Citing a rush on new well applications in response to the ongoing drought, Montecito Water District officials have requested the county impose an emergency moratorium on the requests. The mere announcement served to accelerate the demand with seven new applications submitted the day the story surfaced last week. District manager Tom Mosby argued the moratorium is necessary so long as the emergency drought conditions persist. Montecito’s groundwater basins, notoriously small to start with, are exceptionally hard to manage when the county is approving additional wells, he said. (The district does not issue well permits; the county’s Department of Environmental Health Services does.) Last year, there were 13 applications. Not counting the latest seven, there have been 70 this year. How many of these have been drilled remains unclear. There are roughly 600 permitted wells within the Montecito Water District. Three dozen of them have failed in the past two years, Mosby said.

Supervisor Salud Carbajal, who represents Montecito, said he had not seen the request yet, but he wanted to know whether the idea enjoyed broad community support. Planning and Development director Glenn Russell said such measures are typically countywide and that Montecito’s request is novel. The obvious legal fear is a takings claim. The right of property owners to any water below their properties is legally superior to those held by the water district. If a property owner without a district water meter were denied the ability to drill, that might constitute a “taking” in the eyes of the law. It’s not clear, however, how many vacant parcels of land exist within the Montecito service district that fit this description.
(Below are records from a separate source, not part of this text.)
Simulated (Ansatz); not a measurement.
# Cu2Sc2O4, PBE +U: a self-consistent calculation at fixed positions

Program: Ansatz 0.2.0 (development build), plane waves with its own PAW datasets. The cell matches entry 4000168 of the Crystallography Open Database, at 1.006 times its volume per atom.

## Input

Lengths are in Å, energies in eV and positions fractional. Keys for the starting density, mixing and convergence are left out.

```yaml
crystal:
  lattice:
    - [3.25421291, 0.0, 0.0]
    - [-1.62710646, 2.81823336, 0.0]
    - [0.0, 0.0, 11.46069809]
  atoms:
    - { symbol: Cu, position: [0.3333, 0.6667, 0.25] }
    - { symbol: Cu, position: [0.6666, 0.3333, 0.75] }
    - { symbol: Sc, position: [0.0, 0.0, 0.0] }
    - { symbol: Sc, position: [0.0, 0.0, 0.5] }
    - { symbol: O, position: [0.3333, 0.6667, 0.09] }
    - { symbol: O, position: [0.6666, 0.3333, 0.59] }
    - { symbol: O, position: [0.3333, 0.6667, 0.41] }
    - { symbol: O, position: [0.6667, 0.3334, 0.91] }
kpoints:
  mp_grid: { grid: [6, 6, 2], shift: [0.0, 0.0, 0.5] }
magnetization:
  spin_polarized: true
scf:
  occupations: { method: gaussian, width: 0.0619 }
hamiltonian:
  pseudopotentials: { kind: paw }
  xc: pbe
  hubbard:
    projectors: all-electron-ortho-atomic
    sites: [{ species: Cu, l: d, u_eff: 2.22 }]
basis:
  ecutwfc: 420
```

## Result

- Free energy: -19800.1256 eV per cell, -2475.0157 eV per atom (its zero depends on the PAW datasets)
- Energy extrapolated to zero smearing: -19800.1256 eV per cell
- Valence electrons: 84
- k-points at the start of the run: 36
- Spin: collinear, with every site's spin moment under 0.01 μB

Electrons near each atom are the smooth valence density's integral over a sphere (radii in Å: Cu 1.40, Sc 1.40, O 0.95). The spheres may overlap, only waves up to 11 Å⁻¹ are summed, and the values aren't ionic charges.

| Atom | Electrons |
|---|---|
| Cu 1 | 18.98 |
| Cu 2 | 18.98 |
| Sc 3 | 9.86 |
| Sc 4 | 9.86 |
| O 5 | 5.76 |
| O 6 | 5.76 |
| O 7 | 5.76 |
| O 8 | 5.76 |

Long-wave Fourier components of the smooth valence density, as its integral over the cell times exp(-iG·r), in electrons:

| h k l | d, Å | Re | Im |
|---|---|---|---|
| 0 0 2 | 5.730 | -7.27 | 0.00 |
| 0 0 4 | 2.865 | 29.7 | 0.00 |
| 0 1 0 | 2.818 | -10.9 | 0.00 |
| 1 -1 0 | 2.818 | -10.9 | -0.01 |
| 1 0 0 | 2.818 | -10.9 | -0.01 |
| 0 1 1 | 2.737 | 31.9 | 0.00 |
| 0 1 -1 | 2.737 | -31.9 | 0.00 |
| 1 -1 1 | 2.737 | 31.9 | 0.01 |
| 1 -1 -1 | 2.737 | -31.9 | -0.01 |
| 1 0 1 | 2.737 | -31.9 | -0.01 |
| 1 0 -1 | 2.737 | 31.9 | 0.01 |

Mosby contended it is “illogical” that the water district should be expected to manage its limited water supplies without the power to regulate the number of new wells drilled, and he expressed hope that the supervisors would help address “this disconnect.” Two members of the California Coastal Commission weighed in on the question last week, objecting to three new wells that had been approved at Fernald Point by the Montecito Planning Commission. The Coastal Commissioners argued it made no sense to approve new wells for a groundwater basin suffering from overdraft during a drought emergency, but geologists countered that the water those wells could capture would otherwise flow to the ocean where it would be “wasted.” That matter will be heard by the Coastal Commission in December.